By Elise Franco
Township officials know that without the help of other Mahoning County agencies they’ll get only so far in their efforts to clean up the old Flower Mill — a property neighbors call an eyesore.
Residents who live around the mill, at 4575 S. Canfield Niles Road, have asked for weeks what can be done to clean up some of the mess on the property.
Several people voiced concerns at an Oct. 26 trustees meeting about the large, dilapidated building, high weeds and piles of street grindings on the property.
Zoning Inspector Dave Morrison said a citation was issued Oct. 28 regarding the dozens of street-grinding piles dumped at the front of the property in August.
“The citation is for stockpiling the grindings,” Morrison said. “They’re given a reasonable amount of time — in this case, 30 days — to remove or relocate the material.”
Morrison said there has to be a 4- to 6-foot barrier between the piles and the residential development across the street. He corresponded through email with the property owner’s partner, Jim Steiner. “He wasn’t happy about the citation, and at this point I don’t know if they will comply within 30 days.”
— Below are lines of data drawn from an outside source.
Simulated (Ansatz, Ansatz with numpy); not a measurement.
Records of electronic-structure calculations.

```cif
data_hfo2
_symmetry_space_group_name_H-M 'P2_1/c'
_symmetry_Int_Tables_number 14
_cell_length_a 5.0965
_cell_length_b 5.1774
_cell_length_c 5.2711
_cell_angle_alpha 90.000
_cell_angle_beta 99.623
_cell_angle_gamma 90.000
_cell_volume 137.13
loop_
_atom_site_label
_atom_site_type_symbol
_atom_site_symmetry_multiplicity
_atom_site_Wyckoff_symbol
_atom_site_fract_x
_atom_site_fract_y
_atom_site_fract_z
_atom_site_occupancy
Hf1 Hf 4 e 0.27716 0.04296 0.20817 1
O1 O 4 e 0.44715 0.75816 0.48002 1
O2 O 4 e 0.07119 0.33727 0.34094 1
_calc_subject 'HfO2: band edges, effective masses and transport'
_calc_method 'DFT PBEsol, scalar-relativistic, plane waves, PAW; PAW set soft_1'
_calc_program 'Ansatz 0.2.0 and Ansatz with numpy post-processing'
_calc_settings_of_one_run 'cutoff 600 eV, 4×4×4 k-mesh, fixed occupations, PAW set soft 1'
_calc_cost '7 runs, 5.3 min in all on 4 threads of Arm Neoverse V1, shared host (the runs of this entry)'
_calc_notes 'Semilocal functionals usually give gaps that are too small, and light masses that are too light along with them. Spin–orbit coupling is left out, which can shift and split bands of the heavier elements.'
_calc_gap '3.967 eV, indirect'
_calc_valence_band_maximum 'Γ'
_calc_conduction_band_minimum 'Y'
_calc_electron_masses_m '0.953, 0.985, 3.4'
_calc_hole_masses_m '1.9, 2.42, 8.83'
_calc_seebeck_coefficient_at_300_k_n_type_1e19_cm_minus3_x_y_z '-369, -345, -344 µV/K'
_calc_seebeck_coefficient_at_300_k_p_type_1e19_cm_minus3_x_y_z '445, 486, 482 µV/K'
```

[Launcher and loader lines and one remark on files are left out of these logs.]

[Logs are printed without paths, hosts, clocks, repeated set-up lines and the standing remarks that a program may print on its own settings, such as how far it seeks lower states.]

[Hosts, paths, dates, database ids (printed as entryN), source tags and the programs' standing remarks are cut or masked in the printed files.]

Property owner Shari Francis declined to comment. Her attorney Rob Bouffard of Boardman didn’t return calls for comment.
Trustee Marie Cartwright said previously that after Francis purchased the land several years ago, Steiner tried to have it rezoned from agricultural to industrial to open a towing business there, but his request was denied by the zoning board.
Morrison said rezoning the property in that way would be considered spot zoning, which he knew residents didn’t support.
“I suggested they apply for a conditional-use zoning variance so that the land would revert back to agricultural when they were done,” he said. “To my knowledge, they haven’t done that yet.”
Mary-Helen Smith, county board of health environmental health director, said Steiner isn’t violating any board of health regulations.
She said because the grindings were “processed into a usable construction material,” no permit was required to dump them on the land, and there’s no time limit on how long they can remain there.
“The property owner filled out a notice of intent,” she said. “But they’re not required to obtain a permit because they meet the exemption.”
Morrison said he’s also spoken with Steiner several times about high weeds growing along the property. He said the weeds were sprayed and have since been cut down.
But those aren’t the only issues residents have with the five-acre property.
Besides the greenhouse, two other structures sit on the land — an occupied home at the back of the property, and a smaller, vacant house that Trustee Martha Zarlenga said could have structural problems.
Morrison said the only way to deem the structure a nuisance and eventually have it torn down is to have either the health department or building inspector determine that it’s uninhabitable.
Zarlenga said she’s spoken with the Mahoning County Board of Health and is trying to work with the county building inspector and sanitary engineer’s office to see if the vacant structure can be condemned.
“Because of the condition of the house there, it hasn’t been lived in for years. ... There’s all kind of problems with the foundation, and neighbors are concerned about animals getting in,” she said.
Smith said an inspector checked the structure twice — most recently Oct. 28.
Zarlenga said she’s still waiting to hear back from the county building inspector and sanitary engineer’s office on routes they may be able to take.
Smith said that for the health department to deem a structure a public-health nuisance, it has to show rodent harborage.
“We aren’t structural inspectors, so we look at it from a public-health perspective,” she said. “We would have the ability to abate if we find a combination of rodent harborage, standing water and a food source.
“Although we saw few gaps, there’s no evidence of any rodents. From a health and hygiene perspective, the structure is reasonably weather-tight and rodent-proof.”